The industry's response to the Danfoss Mobile CO₂ Training Unit in 2018 was so positive, the unit will remain in the United States a little longer to give installers, service technicians, and OEM engineers in the Baltimore, MD area another opportunity to receive accessible CO₂ refrigeration systems knowledge and training.
As applications for CO₂ refrigeration systems expand, those within industry must increase their competences regarding its use. To help address this growing need, Danfoss developed the Mobile CO₂ Training Unit in 2016. The training unit blends equipment and components for CO₂ solutions, hands-on training panels, and interactive learning modules with on-site instruction by dedicated Danfoss CO₂ champions who share their in-depth knowledge of the natural refrigerant’s properties and the opportunities and challenges surrounding the use of CO₂.
“Danfoss is a leading provider of CO₂ solutions and we encourage the use of the sustainable refrigerants,” said Hans Ole Matthiesen, Segment Marketing Director, Food Retail at Danfoss.
The Mobile CO₂ Training Unit will be at the Danfoss headquarters in Baltimore, MD January 22–24.
Sign up to attend a training session near you at http://www.bit.ly/CO2Training.

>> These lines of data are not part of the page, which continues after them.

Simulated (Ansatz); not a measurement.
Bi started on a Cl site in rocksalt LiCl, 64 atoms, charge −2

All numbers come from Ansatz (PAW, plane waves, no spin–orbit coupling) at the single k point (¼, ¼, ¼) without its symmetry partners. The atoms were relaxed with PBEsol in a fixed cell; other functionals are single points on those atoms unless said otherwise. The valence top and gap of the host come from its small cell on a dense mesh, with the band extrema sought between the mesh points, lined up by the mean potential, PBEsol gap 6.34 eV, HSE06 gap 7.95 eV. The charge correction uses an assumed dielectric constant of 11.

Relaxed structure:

The CO₂ solutions presented in the mobile training unit range from simple gas-bypass systems to more complex parallel compression solutions with or without heat reclaim. Moreover, the training unit introduces Danfoss’ ejector technology, which industry experts recognize as key in the evolution of transcritical CO₂ refrigeration. These ejectors have the potential to enhance the energy efficiency of their systems by up to 20% on the hottest days of the year, thereby solving a problem that previously limited the use of transcritical CO₂ systems to warmer climates.
Technologies for CO₂ refrigeration are still evolving to offer enhanced performance while increasing the ease of use. As these new technologies emerge, the mobile training unit will be constantly updated with new components, know-how, and learning modules to reflect these changes.